Even though it seems that the Feds plan is to raise interest rates slowly and gradually, keeping the rates still historically low for some time, the way investors decided to take that news provided an outcome that was anything but gradual. The market, as many know, is more or less controlled by the emotional state of its investors. What did this mean for the MSCI US REIT Index when investors found out that interest rates could rise even a little bit? Well naturally it took a nose-dive and is now at a negative return of 9.4 percent for the first time since 2008. Now, to be fair, one cannot put all of the blame on interest rates. One could certainly argue that after a six year rally, and a growth of about 346 percent, that it is entirely possible that the Index and the overall market for real estate was a tad overvalued and due for a bit of a drop. The index even grew 30 percent last year alone. Furthermore, all of the hullabaloo happening in China certainly did not help either.
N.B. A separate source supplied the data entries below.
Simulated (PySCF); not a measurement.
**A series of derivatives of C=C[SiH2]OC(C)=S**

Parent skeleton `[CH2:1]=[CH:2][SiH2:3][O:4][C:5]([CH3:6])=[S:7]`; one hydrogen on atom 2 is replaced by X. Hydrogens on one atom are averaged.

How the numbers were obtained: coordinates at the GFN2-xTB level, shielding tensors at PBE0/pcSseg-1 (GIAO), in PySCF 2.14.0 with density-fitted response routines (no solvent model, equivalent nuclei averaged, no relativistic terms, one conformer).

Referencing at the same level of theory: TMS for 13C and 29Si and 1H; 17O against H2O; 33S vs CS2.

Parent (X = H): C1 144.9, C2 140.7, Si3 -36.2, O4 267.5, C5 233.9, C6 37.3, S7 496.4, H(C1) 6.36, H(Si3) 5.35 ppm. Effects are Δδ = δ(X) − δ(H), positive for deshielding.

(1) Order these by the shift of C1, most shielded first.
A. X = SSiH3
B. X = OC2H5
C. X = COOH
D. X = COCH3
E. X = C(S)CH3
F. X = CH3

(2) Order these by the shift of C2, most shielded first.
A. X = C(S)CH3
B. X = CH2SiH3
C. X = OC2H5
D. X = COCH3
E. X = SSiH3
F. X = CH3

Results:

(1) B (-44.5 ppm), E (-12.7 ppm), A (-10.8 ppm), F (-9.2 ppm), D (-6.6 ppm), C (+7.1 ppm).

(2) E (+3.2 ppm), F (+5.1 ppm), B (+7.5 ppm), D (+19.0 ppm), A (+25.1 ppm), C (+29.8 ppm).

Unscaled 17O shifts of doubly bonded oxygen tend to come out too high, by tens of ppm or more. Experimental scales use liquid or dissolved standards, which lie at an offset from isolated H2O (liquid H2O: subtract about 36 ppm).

Junior business leadership student and PRISM member Jordan Den Herder seemed to agree with the mainstream speculation when he stated, “I am not surprised that people would react so drastically and in such a preemptive manner. Also the Index had been on a growth streak for so many years and was bound to correct itself eventually.” Another PRISM member, Jason Martinez, had this to include: “I have a bit more of a tolerance for such volatility because I try and maintain a long term mindset when it comes to investing in things like indexes. If anything I would hold onto my investment in my REITs index and try and buy even more shares when it hits its trough and has become undervalued.”

Moreover, as interest rates do start to rise, the payments people receive from investing in REITs indexes start to look less and less attractive relative to bonds, along with the fact that as interest rates rise it becomes more expensive for REITs to raise money to fuel their growth. This drove the prices down for REITs sharply in combination with anxiety investors shared about China.

But in the interest of making lemonade out of lemons, one could say that soon would be a great time to invest in certain REITs indexes since they are having their first off-year in 6 years. In any event, it would be wise to wait and see what the Fed actually plans on doing because in theory, the indexes could rally quite a bit if the Fed decides to hold off on raising of interest rates.